Edubabble: a scaffolded, self-reflected authentic C.E.F.R. and Common Core peer assessment collaboration which leverages coding genius hour codesign into project-based inquiry proficiency assessment tracked through Google hangouts and Edmodo accounts in order to start the conversation piece and moving forward to provide real-time feedback sociolinguistic competence metacognitive online anus accountability.

Embedded reading: a series of texts, the first of which is short and simple and contains the target vocabulary and structures being acquired.  The next two or three texts contain the same vocabulary, but add increasingly more dialogue, detail, etc. Invented (basically by accident) by Laurie Clarq and Michelle Whaley, embedded (a.k.a. “scaffolded”) reading provides low-stress buildup to reading complex texts, and lots of vocab repetition.

Feedback: something which teachers love giving, and students’ brains find impossible to use to acquire language.

Food cart/truck: when the crepe/taco/samosa truck comes to your school, and students get to “use the target language in culturally authentic communicative ways.”  A.K.A. kids text and chat in L1 for an hour and say/hear ten words in the target language.  Easy on students, and teacher, and a brilliant way to tick boxes while getting nothing done.

Free voluntary reading (FVR): allowing students to read what they want, with no assessment or “accountability” measures. A significant booster of language acquisition (in L1 and L2), and terrifier of control-freak teachers.

Frequency: how often a word is used in speech or writing.  High-frequency vocabulary items are more often used than low-frequency items, and form the basis of communication.  Good languages teaching begins with the highest-frequency words.

Frequency list: rankings of words from most to less used.  The most-used word in Romance and Germanic languages is the definite article: der, el, le, il, the, etc.

Generative grammar: Chomsky’s explanation of how language works.  In response to B.F. Skinner’s behaviourist theory (we learn language because we want stuff; we get “rewarded” for “saying things properly”), generative grammar accounts for the fact that a language’s speaker can generate an infinite number of sentences with the language’s limited vocabulary, and that speakers are able to “figure out” grammar rules without having them explained (or even modeled).
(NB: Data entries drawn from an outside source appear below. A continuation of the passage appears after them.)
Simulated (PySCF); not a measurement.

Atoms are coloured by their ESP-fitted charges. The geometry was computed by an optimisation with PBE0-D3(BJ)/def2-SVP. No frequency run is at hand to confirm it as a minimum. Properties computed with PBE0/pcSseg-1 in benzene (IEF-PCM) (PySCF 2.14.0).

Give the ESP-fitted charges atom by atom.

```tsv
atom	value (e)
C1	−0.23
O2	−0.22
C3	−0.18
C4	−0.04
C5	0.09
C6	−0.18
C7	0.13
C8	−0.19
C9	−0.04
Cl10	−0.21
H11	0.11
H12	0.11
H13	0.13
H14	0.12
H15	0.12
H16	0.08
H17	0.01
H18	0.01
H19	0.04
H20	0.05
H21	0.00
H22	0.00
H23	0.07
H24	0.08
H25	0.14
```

Grammar 1. a set of rules describing how a language’s components interact 2. a tool useful for boring students and reinforcing teacher ego 3. In most of the world salient only in the learning of computer languages, but in too many places fed directly to students of living languages 4. A thing whose mastery– like speech– is the result, not the cause, of language acquisition 5. “Analyzing language is like dissecting a frog. Few people are interested and the frog dies.” — after E.B. White, via Dennis Doyle

Grammarian: someone who believes that explaining the parts will lead to speaking the whole

Green Bible: Ray and Seely’s “how to do T.P.R.S.” book Teaching Fluency Through T.P.R. Storytelling. Written at the suggestion of Susan Gross, who urged Ray to clarify his method and provide a reference for T.P.R.S. practitioners.

James Asher: American psychologist and the rediscoverer of T.P.R.— total physical response– where teachers speak and gesture, and students gesture, as a way of helping recall.

L1: a speaker’s first (native) language.  What they grew up hearing.

L2, L3 etca language learned in some kind instructional or immersion setting.

Language: a dialect with an army

Learning 1. Consciously manipulating language (vocab and grammar) to try to acquire it 2. What one can do with language when one has time to consciously think of vocab, rules, etc.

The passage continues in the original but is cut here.